Data Visualization Techniques using 'R'
Why we need visualization techniques ??
Because it tells stories about increasing volume of data. It is an art to convert numbers into knowledge.
There are 7 types of charts which we use frequently in R, they are
1. Scatter Plot
2. Histogram
3. Bar Chart
4. Box Plot
5. Area Chart
6. Heat Map
7. Correlogram
Selecting the Right Chart Type
There are four basic presentation types
1. Comparison
2. Composition
3. Distribution
4. Relationship
Now the question is which one is most suited for your data, it depends on
1. How many variables do you want to show in single chart?
2. How many data points will you display for each variable?
3. Will you display values over a period of time, or among items or groups?
The below figure explains about selecting right chart type -
let's understand these charts one by one using Big Mart Dataset (find it here)
1. Scatter Plot
Scatter Plot is used to see the relationship between two continuous variables -
Here is the R code for simple scatter plot using ggplot() and geom_point()
library(ggplot2)
data = Big.Mart.Dataset...Sheet1
ggplot(data, aes(Item_Visibility, Item_MRP)) + geom_point() + scale_x_continuous("Item Visibility", breaks = seq(0,0.35,0.05))+ scale_y_continuous("Item MRP", breaks = seq(0,270,by = 30))+ theme_bw()
Now, we can view a third variable in the same chart. Let's take a categorical variable (Item_Type) which will give the characteristic (Item_Type) of each dataset. Different categories are depicted by
way of different color for item_type in below chart.
## The R code with addition of 1 category:
ggplot(data, aes(Item_Visibility, Item_MRP)) + geom_point(aes(color = Item_Type)) +
scale_x_continuous("Item Visibility", breaks = seq(0,0.35,0.05))+
scale_y_continuous("Item MRP", breaks = seq(0,270,by = 30))+
theme_bw() + labs(title="Scatterplot")
let's make it clear by creating different plot for each item_type
The R code for separate item_type:
ggplot(data, aes(Item_Visibility, Item_MRP)) + geom_point(aes(color = Item_Type)) +
scale_x_continuous("Item Visibility", breaks = seq(0,0.35,0.05))+
scale_y_continuous("Item MRP", breaks = seq(0,270,by = 30))+
theme_bw() + labs(title="Scatterplot") + facet_wrap( ~ Item_Type)
2. Histogram
Histograms are used to plot continuous variables. It breaks the data into bins and shows frequency distribution of these bins. We can always change the bin size and can see it's effect on visualization.

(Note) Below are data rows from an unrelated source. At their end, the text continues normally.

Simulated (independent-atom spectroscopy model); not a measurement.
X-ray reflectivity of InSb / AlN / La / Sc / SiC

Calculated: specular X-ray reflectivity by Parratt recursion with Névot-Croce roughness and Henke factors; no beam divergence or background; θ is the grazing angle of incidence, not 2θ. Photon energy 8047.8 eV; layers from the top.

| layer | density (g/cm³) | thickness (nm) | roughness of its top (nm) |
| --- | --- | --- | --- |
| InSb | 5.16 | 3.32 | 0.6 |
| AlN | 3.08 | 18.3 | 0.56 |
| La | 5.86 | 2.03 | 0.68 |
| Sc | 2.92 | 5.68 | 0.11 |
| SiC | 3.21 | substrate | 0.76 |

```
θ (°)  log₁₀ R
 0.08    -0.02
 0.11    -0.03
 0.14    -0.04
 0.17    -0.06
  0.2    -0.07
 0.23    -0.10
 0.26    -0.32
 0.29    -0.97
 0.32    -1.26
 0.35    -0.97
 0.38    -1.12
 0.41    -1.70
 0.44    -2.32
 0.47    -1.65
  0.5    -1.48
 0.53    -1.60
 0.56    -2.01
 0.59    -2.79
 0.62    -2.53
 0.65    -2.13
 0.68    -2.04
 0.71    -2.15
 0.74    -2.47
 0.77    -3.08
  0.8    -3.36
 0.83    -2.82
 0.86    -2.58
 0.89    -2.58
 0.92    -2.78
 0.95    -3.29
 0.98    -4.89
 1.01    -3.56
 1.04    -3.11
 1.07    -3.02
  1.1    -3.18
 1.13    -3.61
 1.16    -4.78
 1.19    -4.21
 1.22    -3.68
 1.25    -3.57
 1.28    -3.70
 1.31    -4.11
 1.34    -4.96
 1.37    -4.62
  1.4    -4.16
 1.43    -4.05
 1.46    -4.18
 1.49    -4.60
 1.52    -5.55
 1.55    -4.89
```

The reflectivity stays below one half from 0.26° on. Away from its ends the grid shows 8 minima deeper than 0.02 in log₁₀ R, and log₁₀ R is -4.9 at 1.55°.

From our Mart dataset, if we want to know the count of items on the basis of their cost, then we can plot the histogram using continuous variable Item_MRP as shown below:
The R code for above plot:
ggplot(data, aes(Item_MRP)) + geom_histogram(binwidth = 2)+
scale_x_continuous("Item MRP", breaks = seq(0,270,by = 30))+
scale_y_continuous("Count", breaks = seq(0,200,by = 20))+
labs(title = "Histogram")
3. Bar Chart
Bar Chart is used when we want to plot a categorical variable or a combination of categorical and continuous variable.
From our Mart data if we want to know number of Mart established in particular year, then bar chart will be more suitable option.
The R code for above graph is here:
ggplot(data, aes(Outlet_Establishment_Year)) + geom_bar(fill = "red")+theme_bw()+
scale_x_continuous("Establishment Year", breaks = seq(1985,2010)) +
scale_y_continuous("Count", breaks = seq(0,1500,150)) +
coord_flip()+ labs(title = "Bar Chart") + theme_gray()
Vertical Bar Chart
As a variation, we can remove coord_flip() parameter to get the above bar chart vertically.
The R code for above chart is here:
ggplot(data, aes(Item_Type, Item_Weight)) + geom_bar(stat = "identity", fill = "darkblue") + scale_x_discrete("Outlet Type")+ scale_y_continuous("Item Weight", breaks = seq(0,15000, by = 500))+ theme(axis.text.x = element_text(angle = 90, vjust = 0.5)) + labs(title = "Bar Chart")
Stacked Bar Chart
The R code for above graph is here:
ggplot(data, aes(Outlet_Location_Type, fill = Outlet_Type)) + geom_bar()+
labs(title = "Stacked Bar Chart", x = "Outlet Location Type", y = "Count of Outlets")
4. Box Plot
Box Plot are used to plot a combination of continuous and categorical variable. This plot is useful for visualize the spread of data and detect outliers. It shows five statistically significant numbers- the minimum, the 25th percentile, the median, the 75th percentile and the maximum.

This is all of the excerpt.